In this section I was also encouraged to see hydrogen treated with caution rather than hype, as a storage medium in situations where electricity doesn't appear practical, e.g. 'providing an alternative to coking coal and other high-carbon fuels currently used for industrial heating'. I'm not sure whether hydrogen would be practical for that either, however it definitely should not be treated as a better alternative where electric options actually exist and are much more efficient.

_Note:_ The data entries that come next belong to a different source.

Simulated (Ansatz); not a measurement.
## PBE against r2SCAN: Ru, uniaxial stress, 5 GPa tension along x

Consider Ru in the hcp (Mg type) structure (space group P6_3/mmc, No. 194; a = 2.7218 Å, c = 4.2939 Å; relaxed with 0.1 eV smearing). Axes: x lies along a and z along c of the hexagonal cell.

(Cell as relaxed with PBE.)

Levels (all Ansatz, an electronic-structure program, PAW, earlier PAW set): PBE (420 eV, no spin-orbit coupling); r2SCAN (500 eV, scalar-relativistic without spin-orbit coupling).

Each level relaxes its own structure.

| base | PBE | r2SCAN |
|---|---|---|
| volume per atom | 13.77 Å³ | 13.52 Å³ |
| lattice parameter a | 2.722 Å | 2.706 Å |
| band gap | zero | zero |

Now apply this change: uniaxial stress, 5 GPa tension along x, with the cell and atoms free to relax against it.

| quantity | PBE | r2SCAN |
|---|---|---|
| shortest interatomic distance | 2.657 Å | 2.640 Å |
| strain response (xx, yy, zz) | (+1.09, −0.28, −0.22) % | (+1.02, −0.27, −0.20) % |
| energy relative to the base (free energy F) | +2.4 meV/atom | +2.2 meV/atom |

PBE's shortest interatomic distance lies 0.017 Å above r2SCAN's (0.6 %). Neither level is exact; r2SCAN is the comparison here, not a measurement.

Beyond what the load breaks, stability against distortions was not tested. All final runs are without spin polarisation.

Subsequent sections ('pillars') of the review cover net zero and the economy, the community, the individual, and the future. This taxonomy strikes me as designed for a conservative party audience and avoids the more usual approach of dividing up emissions mitigation targets by sectors, such as transport, built environment, etc. These subdivisions are to be found in the review, albeit distributed rather arbitrarily. Are net zero homes really a matter for the individual? As the review acknowledges, house builders determine the carbon emissions of new homes and renters have no control whatsoever over the energy efficiency of where they live. Homeowners have options, which are limited by financial, technological, and regulatory factors. The 'challenges and opportunities' part of the Net Zero Homes subsection is an enraging reminder of why Britain still has cold, damp, and wasteful housing stock:

The UK's housing stock is older than similar nations, with over half the homes in England built before 1965 and almost 20% built before 1919. According to the ONS, the age of a property is the single biggest factor affecting its energy efficiency. Nearly half of low-income households in England still live in homes with an Energy Performance Certificate (EPC) rating of D or below, meaning they may use 27% more gas and 18% more electricity on average than EPC C-rated homes. [...]

The UK has experienced years of low home insulation rates. In 2013, government cut support for insulation and rates fell by around 90%, with successive policies failing to resurrect the industry due to being ended early or not funded enough. [...]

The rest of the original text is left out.